Easy to miss…

Twice in the past month, I’ve driven along New Mexico highway 61 between Deming and San Lorenzo on the way to Lake Roberts. It’s a seldom traveled route worthy of a detour if you’ve ever looking for a slightly longer and more scenic drive to Silver City from Las Cruces.

The road wanders along the Mimbres River valley, passing through a rapidly changing southwestern landscape with fascinating rock structures, groves of cottonwoods, hills dotted with pinon and juniper, and eventually leading to ponderosa pine forests as you approach Lake Roberts.

On my last two trips, I stopped to photograph an old homestead in the village of San Juan that in my mind was once probably one of the finest residences in the Mimbres Valley. I am sure most people driving along New Mexico 61 just zip by the house and don’t register it as anything more than just a ramshackle adobe home from a past era.

It caught my eye because I think it exhibits what is classic northern New Mexico territorial style architecture.

If you search “New Mexico territorial style architecture,” structures fitting that description usually include the following elements: The walls are traditional adobe, but with white-trimmed Greek Revival arches over the windows and doors, formal porches with square (instead of rounded) posts and rows of red bricks along the top of the walls. Homes of this genre in the most northern reaches of New Mexico often had pitched corrugated tin roofs to shed more frequent snow and heavier rains. The bricks along the tops of the walls on flat-roofed homes were added to help stabilize the adobe walls and keep them from melting away in the region’s monsoon rains.

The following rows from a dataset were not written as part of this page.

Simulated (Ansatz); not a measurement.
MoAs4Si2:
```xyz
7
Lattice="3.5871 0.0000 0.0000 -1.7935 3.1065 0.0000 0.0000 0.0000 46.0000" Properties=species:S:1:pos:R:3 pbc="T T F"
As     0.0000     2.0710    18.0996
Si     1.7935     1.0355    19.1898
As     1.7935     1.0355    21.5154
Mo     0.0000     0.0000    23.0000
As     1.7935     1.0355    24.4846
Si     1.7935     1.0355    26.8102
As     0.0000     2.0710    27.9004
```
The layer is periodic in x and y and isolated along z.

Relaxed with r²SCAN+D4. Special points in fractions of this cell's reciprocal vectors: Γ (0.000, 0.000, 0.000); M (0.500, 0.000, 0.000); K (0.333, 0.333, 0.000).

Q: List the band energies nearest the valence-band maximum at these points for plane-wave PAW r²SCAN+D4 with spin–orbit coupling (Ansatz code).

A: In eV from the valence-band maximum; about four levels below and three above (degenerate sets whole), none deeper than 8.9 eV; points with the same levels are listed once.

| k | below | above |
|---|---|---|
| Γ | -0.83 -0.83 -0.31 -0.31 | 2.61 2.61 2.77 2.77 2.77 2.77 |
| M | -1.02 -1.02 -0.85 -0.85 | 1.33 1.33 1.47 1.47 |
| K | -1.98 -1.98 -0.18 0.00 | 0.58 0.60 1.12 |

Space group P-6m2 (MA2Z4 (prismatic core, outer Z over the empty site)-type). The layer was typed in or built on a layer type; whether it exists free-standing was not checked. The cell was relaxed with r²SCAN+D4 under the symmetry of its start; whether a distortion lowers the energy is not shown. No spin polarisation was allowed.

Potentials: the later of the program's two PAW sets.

New Mexico territorial style home with brick on top of adobe walls
Northern New Mexico territorial style with pitched tin roof

The “New Mexico Territorial” design was introduced New Mexico beginning in the 1800s by Americans who lamented the lack of architectural detail they had come to expect in homes and other buildings in the eastern United States. As one early American general observed, cities in northern New Mexico were nothing but a collection of “a few mud huts.” A U.S. Dragoon, William Bennett, described the town of Las Vegas as “a great pile of unbaked brick” adding, “Upon closer inspection everything about the town was dirty and filthy… [with] miserable dirty streets [that] all look alike.” And, as U.S. soldier Frank Edwards described his first visit to the village of Mora:  “nothing could be more discouraging to me… than the first view of this town.”

The wooden trim for the windows, doors and porches was not immediately available in New Mexico in the time period when American first began arriving in the early 1800s. Gen. Stephen Watts Kearny, who was assigned to New Mexico in 1846 to lead American troops in the Mexican-American war, apparently agreed with the dearth of architectural detail in the region. A search about New Mexico Territorial style said the general himself ordered machinery to establish a mill to cut wood to allow addition of Greek Revival elements to enhance the appearance of the “mud huts” so prevalent in the state.

New Mexico Territorial style is different than the Pueblo Revival architecture that was introduced by famed New Mexico architect John Gaw Meem in the 1920s and 1930s. That style featured multi levels, more rounded walls and protruding round vigas similar to those features found in New Mexico’s historic pueblos.

Pueblo revival style home

It was clear to me that the home along the Mimbres Valley in the village of San Juan was carefully designed and constructed by its proud owner. The windows all exhibited the Greek Revival arches and the tin roof included two dormers that would not have appeared on an ordinary “mud hut.” The yard was once fenced in and landscaped, from what I could observe. I was not able to see the west side of the home, where I suspect there was a porch and entrance that welcomed residents of the home and visitors.

Note dormers and window accents circled in blue
North side of the house. Note remnants of fence and dormer.

As I said earlier, I suspect it was one of the finest homes in this remote part of southwestern New Mexico. I wonder what stories this old home could tell about its occupants. So if you’re driving on New Mexico 61 some day in the future, stop in San Juan and take a look at the old homestead, then ponder what stories it might tell.